Moving effortlessly between symbolist poetry and Barbie dolls, artificial intelligence and Kleist, Kant, and Winnicott, Barbara Johnson not only clarifies psychological and social dynamics; she also re-dramatizes the work of important tropes--without ever losing sight of the ethical imperative with which she begins: the need to treat persons as persons.

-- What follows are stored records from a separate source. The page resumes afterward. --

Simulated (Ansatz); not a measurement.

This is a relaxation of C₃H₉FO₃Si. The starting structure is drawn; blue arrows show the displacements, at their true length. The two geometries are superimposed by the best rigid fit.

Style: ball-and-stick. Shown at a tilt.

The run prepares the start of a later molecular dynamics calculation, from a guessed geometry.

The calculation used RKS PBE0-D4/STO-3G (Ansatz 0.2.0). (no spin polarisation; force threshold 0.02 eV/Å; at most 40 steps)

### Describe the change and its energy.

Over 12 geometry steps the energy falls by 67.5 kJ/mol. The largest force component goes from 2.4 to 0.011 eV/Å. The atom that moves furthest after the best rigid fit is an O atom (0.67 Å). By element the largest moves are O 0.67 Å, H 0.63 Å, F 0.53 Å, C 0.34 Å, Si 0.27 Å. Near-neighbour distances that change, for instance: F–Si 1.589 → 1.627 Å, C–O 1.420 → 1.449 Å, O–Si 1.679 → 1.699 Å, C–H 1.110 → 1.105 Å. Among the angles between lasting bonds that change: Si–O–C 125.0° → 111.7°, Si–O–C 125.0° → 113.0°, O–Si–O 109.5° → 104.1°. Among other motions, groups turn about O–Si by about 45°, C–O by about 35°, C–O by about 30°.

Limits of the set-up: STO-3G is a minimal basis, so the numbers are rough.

In Persons and Things, Johnson turns deconstruction around to make a fundamental contribution to the new aesthetics. She begins with the most elementary thing we know: deconstruction calls attention to gaps and reveals that their claims upon us are fraudulent. Johnson revolutionizes the method by showing that the inanimate thing exposed as a delusion is central to fantasy life, that fantasy life, however deluded, should be taken seriously, and that although a work of art "is formed around something missing," this "void is its vanishing point, not its essence." She shows deftly and delicately that the void inside Keats's urn, Heidegger's jug, or Wallace Stevens's jar forms the center around which we tend to organize our worlds.

The new aesthetics should restore fluidities between persons and things. In pursuing it, Johnson calls upon Ovid, Keats, Poe, Plath, and others who have inhabited this in-between space. The entire process operates via a subtlety that only a critic of Johnson's caliber could reveal to us.